Make the DBT dependency optional #412
Description
Alternative title: Sudden dependency bloat in data-diff 4.0 and up
Overview of the problem
Version 0.3.2 of data-diff required 11 dependencies total, most of which are already very popular libraries, like "rich", "click", and "dsnparse".
Version 0.4.0 of data-diff introduced 66 new dependencies (!).
This is due to the introduction of the mandatory "dbt" dependency, even for users who don't plan to use the --dbt
switch.
Implications of not fixing this
-
Minimum load time for the tool increased from
0.165
seconds to2.410
seconds (!!) -
Extra requirements might collide with the requirements of other Python libraries, and make it harder for our non-dbt users to have data-diff installed alongside them.
-
Users who would consider using data-diff as a lightweight tool might be put out by the large number of dependencies.
-
That is also true in regards to being included by default in package managers. For example, in Ubuntu you can
apt install python3-lark
to install Lark. It would have been much harder to include it if it had many dependencies.

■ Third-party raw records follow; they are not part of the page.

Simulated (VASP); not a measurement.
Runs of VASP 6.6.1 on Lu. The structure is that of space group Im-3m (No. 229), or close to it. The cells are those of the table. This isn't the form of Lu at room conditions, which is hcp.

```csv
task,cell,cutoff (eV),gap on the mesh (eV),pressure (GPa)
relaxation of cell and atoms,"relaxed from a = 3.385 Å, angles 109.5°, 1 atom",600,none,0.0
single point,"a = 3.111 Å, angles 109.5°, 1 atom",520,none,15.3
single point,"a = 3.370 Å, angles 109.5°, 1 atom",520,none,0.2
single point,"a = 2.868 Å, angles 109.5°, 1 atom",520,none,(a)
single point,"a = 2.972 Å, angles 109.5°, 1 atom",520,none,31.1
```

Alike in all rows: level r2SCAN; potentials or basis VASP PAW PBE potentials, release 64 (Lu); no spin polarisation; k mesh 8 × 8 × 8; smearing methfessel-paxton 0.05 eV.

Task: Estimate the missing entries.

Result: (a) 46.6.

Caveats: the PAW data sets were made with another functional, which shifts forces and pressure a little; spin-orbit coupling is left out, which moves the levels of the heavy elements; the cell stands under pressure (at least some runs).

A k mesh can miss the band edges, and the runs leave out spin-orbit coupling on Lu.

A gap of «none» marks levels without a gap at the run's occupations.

Implications of fixing this
Users that don't already have dbt installed, and run --dbt
, will see a message telling them to use pip install data-diff[dbt]
which will install dbt.
However, there is absolutely no point in using the --dbt
switch if you don't already have dbt installed and configured.
Conclusion
I think there is no reason to keep dbt as a dependency, but very good reasons to make it optional.